A major league baseball Hall of Fame voter is proposing that the Baseball Writer's Association of America adjusts its rules to allow Yankees legends Derek Jeter and Mariano Rivera to be inducted into the Baseball Hall of fame together.
With Jeter announcing this week this will be his last season and Rivera hanging up his cleats a year earlier, the earliest either would be eligible for enshrinement would be 2019 given MLB's rule that players be out of the game at least five years before they are eligible for such distinction.
If Poughkeepsie Journal columnist Dan Pietrafesa had his way the sport would now bend it's rule to allow both stars to stroll into immortality side by side. "It's the right thing to do," Pietrafesa writes. "Jeter and Rivera came up through the New York Yankees organization together, won five World Series titles together with class on and off the field, and belong together on the stage in Cooperstown delivering their induction speeches on the same July day in 2019."

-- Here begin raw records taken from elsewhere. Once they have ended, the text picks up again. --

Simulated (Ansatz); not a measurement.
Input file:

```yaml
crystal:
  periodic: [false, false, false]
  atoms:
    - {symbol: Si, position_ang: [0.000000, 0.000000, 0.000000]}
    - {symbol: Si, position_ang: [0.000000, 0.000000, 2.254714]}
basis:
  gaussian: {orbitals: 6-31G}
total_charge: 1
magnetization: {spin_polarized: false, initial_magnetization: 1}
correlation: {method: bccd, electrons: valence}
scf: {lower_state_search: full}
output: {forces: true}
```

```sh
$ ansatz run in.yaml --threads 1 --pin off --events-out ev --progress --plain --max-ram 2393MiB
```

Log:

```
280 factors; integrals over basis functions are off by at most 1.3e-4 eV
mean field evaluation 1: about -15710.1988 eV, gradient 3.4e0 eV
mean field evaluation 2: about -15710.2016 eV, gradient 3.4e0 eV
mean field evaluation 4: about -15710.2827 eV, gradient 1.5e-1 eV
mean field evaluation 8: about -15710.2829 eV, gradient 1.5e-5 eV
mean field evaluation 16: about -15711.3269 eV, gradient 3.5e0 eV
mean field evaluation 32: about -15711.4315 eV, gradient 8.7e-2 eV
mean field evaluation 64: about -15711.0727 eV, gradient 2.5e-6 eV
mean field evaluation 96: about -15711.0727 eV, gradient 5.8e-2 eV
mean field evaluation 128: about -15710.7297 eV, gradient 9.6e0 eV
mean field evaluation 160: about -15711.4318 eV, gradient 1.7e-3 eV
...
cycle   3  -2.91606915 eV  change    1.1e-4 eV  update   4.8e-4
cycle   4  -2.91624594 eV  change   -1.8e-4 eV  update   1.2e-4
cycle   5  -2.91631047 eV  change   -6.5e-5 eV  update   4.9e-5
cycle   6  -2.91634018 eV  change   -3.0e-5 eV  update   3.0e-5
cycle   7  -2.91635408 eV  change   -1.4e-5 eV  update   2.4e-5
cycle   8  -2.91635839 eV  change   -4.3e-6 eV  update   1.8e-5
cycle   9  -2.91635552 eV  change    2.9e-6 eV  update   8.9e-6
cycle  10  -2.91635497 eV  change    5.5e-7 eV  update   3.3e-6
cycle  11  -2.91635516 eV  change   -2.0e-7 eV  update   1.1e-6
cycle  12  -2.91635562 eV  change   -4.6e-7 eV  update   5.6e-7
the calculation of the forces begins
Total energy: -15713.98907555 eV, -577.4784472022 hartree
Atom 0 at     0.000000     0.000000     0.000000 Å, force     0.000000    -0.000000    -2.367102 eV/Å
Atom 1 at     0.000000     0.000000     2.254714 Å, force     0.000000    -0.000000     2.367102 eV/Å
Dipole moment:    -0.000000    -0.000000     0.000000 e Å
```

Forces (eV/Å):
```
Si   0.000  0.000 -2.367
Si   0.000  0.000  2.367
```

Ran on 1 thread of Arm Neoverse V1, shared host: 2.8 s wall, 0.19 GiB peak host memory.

Pietrafesa points out similar adjustments have been made before, in particular involving fellow Yankees greats Lou Gehrig was elected in a special vote at the 1939 Winter Meetings because it was uncertain how much longer he would live and Joe DiMaggio was elected to the Hall in 1955, despite retiring just four-years before in 1951.
"Like Gehrig and DiMaggio, Jeter and Rivera had their moments as they became a part of the Yankee lore," Pietrafesa adds.
Jeter is the only player to bang out 3,000 hits in a Yankee uniform. He also sports a career .312 career batting average and can finish his career among the top-5 players all-time in hits with 201 hits this season.
Rivera, meanwhile, ranks as MLB's all-time saves leader with 652, and has the lowest career all-time earned run average for pitchers hurling at least 1,000 innings at 2.21.